Code Audit

The code audit workflow compares a paper’s claims against its public codebase to identify mismatches, undocumented deviations, and reproducibility risks. It bridges the gap between what a paper says and what the code actually does.

Usage

From the REPL:

/audit arxiv:2401.12345
/audit https://github.com/org/repo --paper arxiv:2401.12345

From the CLI:

feynman audit 2401.12345

When given an arXiv ID, Feynman locates the associated code repository from the paper’s links, Papers With Code, or GitHub search. You can also provide the repository URL directly.

How it works

The audit workflow operates in two passes. First, the researcher agent reads the paper and extracts all concrete claims: hyperparameters, architecture details, training procedures, dataset splits, evaluation metrics, and reported results. Each claim is tagged with its location in the paper for traceability.
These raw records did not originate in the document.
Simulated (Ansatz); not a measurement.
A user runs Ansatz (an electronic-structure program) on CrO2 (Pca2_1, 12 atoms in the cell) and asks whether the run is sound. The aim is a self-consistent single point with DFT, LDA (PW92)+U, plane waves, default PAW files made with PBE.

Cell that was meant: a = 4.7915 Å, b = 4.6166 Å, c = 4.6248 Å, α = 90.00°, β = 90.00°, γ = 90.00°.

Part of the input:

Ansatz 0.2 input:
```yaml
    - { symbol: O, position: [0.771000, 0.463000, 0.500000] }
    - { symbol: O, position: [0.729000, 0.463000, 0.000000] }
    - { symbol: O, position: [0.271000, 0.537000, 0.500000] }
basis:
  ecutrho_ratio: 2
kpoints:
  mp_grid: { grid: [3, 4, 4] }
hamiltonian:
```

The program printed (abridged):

Second, the verifier agent examines the codebase to find the corresponding implementation for each claim. It checks configuration files, training scripts, model definitions, and evaluation code to verify that the code matches the paper’s description. When it finds a discrepancy — a hyperparameter that differs, a training step that was described but not implemented, or an evaluation procedure that deviates from the paper — it documents the mismatch with exact file paths and line numbers.

The audit also checks for common reproducibility issues like missing random seeds, non-deterministic operations without pinned versions, hardcoded paths, and absent environment specifications.

Output format

The audit report contains:

  • Match Summary — Percentage of claims that match the code
  • Confirmed Claims — Claims that are accurately reflected in the codebase
  • Mismatches — Discrepancies between paper and code with evidence from both
  • Missing Implementations — Claims in the paper with no corresponding code
  • Reproducibility Risks — Issues like missing seeds, unpinned dependencies, or hardcoded paths

When to use it

Use /audit when you are deciding whether to build on a paper’s results, when replicating an experiment, or when reviewing a paper for a venue and want to verify its claims against the code. It is also useful for auditing your own papers before submission to catch inconsistencies between your writeup and implementation.